Here’s the catch — With the intention of someday learning as many of the associated languages as possible, I’d like the machine to be able to handle a minimal but useable subset of any of the writing systems commonly found in the Seattle, WA / Vancouver, BC area of North America. That list contains at least eleven different writing systems, maybe more (see the list below); and since three of them are Japanese and Traditional and Simplified Chinese, fitting a useable subset into only 4096 glyphs seems problematic at best.

I had been thinking of having a second glyph set of the same size, selectable by flipping a flag in a register somewhere. That would allow me to choose from among 8192 glyphs to put on screen at any given time, albeit in a rather clumsy manner. Still, it works for the Commodore 128. Alternatively, it occurs to me that I could do something with a variable-length code and double-width characters for the ones that take up two bytes. I think that's the technique they used in Asian releases of early 80s microcomputers, but with 12-bit bytes that makes for a potentially enormous amount of ROM needed to store the screen font. In the extreme case, if every glyph took two bytes (24 bits) I’d have more code points than Unicode by a factor of over 900% — plainly absurd.

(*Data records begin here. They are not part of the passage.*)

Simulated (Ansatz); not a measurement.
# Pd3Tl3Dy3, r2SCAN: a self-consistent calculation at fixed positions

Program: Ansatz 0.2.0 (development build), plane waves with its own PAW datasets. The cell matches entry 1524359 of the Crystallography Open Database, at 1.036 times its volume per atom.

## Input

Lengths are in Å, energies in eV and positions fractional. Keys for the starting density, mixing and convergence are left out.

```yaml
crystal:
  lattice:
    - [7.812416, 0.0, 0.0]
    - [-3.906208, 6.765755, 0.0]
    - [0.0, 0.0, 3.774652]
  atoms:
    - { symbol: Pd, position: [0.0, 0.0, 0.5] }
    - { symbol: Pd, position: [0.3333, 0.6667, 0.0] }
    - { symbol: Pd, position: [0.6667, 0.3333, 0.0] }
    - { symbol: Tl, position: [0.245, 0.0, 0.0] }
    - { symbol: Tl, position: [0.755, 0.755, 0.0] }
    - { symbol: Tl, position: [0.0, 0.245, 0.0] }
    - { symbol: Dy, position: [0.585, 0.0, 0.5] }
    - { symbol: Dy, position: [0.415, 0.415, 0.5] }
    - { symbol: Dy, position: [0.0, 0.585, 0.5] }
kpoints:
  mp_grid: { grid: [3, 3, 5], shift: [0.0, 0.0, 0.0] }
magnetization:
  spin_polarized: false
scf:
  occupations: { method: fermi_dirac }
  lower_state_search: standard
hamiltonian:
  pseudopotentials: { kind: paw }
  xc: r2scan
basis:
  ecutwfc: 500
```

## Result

Alphabetical list of what I’d like to cram into 4096 code points:

• Arabic, for Persian (among others?) — will need a lot of extra glyphs due to positional variation of letterforms

• Cyrillic, for Russian (among others?)

• Devanagari, for Hindi — a beautiful writing system but very complex; how did the Indians represent it in the 80s?

• Gurmukhi, for Punjabi

• Japanese (at least the Kana) — Japanese newspapers stick to a list of the 1945 most common Kanji; would those be enough?

• Korean (combining Jamo similar to that in Unicode only; if the Koreans don't really need Hanja, I don’t either)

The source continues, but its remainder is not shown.